Microwave band on-chip coil technique for single electron spin resonance in a quantum dot

TL;DR

This paper presents the development and testing of microwave on-chip microcoils for single electron spin resonance in quantum dots, including design optimization, electromagnetic analysis, and a compensation technique to improve signal clarity.

Contribution

It introduces a novel on-chip coil design and a microwave electric field compensation method to enhance single electron spin resonance measurements in quantum dots.

Findings

Optimized coil designs with favorable impedance and field distribution.

Effective suppression of photon assisted tunneling signals.
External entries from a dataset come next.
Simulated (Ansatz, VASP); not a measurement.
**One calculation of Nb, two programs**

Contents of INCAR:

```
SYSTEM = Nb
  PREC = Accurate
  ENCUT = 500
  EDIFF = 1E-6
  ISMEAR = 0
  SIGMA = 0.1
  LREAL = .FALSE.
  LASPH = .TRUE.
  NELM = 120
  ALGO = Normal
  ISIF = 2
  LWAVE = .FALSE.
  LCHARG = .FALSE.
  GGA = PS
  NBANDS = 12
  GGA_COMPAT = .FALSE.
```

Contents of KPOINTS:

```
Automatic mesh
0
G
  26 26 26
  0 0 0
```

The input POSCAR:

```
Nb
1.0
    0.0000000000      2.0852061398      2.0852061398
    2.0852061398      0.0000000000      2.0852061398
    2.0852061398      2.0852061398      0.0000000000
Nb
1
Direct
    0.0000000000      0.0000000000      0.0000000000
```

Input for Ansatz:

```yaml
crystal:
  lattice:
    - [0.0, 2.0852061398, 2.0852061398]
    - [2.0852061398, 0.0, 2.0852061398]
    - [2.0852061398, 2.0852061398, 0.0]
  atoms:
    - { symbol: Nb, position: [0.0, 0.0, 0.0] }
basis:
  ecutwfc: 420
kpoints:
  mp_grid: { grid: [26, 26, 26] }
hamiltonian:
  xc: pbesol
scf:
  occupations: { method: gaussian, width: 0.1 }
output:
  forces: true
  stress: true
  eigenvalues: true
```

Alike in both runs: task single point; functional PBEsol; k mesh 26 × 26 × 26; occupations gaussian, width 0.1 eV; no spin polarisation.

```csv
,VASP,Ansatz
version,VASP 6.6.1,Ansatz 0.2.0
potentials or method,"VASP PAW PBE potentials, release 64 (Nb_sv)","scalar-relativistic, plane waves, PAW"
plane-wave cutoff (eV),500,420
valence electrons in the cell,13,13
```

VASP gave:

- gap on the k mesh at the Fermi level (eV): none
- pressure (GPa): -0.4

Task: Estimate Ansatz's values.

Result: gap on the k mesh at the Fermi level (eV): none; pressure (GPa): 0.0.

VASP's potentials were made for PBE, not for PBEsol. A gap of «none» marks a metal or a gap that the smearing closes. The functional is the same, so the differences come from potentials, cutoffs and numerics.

Successful operation at dilution temperatures for quantum dot experiments.

Abstract

Microwave band on-chip microcoils are developed for the application to single electron spin resonance measurement with a single quantum dot. Basic properties such as characteristic impedance and electromagnetic field distribution are examined for various coil designs by means of experiment and simulation. The combined setup operates relevantly in the experiment at dilution temperature. The frequency responses of the return loss and Coulomb blockade current are examined. Capacitive coupling between a coil and a quantum dot causes photon assisted tunneling, whose signal can greatly overlap the electron spin resonance signal. To suppress the photon assisted tunneling effect, a technique for compensating for the microwave electric field is developed. Good performance of this technique is confirmed from measurement of Coulomb blockade oscillations.